Qualifying the Customer
Over the years, the public has become much better educated about windshield repair. They have a better understanding of the process and expected results than they did 30 years ago. In fact, many customers will already have had a break repaired in the past. However, there are still enough people out there, either unfamiliar with glass repair, or that have unrealistic expectations of what you can achieve for them. Therefor, it is up to you to not only qualify the break to make sure that it is repairable, but also to qualify the customer to make sure they are a good candidate for repair. Let's go over a few points to help with this. These will allow you to keep customer education in mind at all times. In the end, even if your repair is functional, safe and legal, if it does not meet their aesthetic expectations, you can miss out on a 5-star review, recommendations and revenue.
1. Don't do a repair for a picky customer just to make a quick buck. Your long term reputation is much more valuable.
2. Just because it is repairable does not mean the customer wants it. A person with a brand new BMW that shines like the sun may come in with a break on the driver's side that is a little crunchy. If the customer has never had a repair done and thinks you will make it look like it came off the showroom floor, ask what his comprehensive deductible is. If it is $0, he or she will probably want a new windshield. If it is $1000, you can begin to educate the customer on the cost savings and clarity expectations. Couple this with assurances of safety and legality and you will most likely have a happy customer.
3. Develop a standard educational talk that covers all repair aspects and expectations, then adapt it to each individual case.
4. Cost savings is a big part of our business, but not everything. If a farmer comes in with an old pickup truck and there is a huge combination break right in his main line of vision, don't take the quick money. Even if he says that he will be fine with it. State laws are all different. Also, there is still much ambiguity about liability/negligence in cases such as this. Just tell him that, you don't feel it would be safe and you don't want any customer to drive with work that you deem unsatisfactory. He will understand.

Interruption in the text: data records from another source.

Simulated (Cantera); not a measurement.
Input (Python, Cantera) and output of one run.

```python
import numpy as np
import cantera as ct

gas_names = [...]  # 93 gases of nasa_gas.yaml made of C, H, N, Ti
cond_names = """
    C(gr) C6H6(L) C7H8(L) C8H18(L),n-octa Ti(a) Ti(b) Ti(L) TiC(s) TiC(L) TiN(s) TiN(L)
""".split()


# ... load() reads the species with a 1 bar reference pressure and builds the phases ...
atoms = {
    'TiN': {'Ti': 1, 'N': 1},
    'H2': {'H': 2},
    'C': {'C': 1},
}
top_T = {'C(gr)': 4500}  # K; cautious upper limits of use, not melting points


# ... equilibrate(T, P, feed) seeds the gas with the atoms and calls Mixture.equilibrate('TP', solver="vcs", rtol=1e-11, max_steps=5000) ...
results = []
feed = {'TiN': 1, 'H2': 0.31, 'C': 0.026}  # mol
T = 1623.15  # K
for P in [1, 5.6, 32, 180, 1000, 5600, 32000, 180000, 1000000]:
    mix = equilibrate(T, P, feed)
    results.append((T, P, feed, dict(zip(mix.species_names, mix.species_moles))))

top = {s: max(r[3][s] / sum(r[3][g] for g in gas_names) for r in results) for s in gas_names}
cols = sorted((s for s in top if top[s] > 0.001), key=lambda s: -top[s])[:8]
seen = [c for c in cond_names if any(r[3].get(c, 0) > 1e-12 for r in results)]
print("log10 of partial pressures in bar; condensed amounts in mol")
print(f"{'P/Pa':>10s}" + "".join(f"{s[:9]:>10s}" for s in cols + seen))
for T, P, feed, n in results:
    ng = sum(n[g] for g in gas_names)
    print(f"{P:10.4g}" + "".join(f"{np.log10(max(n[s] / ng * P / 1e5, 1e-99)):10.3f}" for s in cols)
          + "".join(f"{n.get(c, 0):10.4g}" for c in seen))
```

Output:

5. OK. Now for the good stuff. As long as you talk to each customer beforehand, you will find that you can also take some chances. In fact, with our system and good techniques, you may find that some repairs that you think will have very little chance of filling properly will actually leave you, and the customer, pleasantly surprised! A big, nasty, half-dollar sized combo break in the passenger lower corner is a great chance to test your skills and the power of our system. Our retail side has done stunning work on hundreds of breaks over the years that our competition wouldn't even attempt. In the end, we made money, increased market share and became the "go to" repair shop in the area!
6. In the end, be smart, be safe, be honest and GO FOR IT!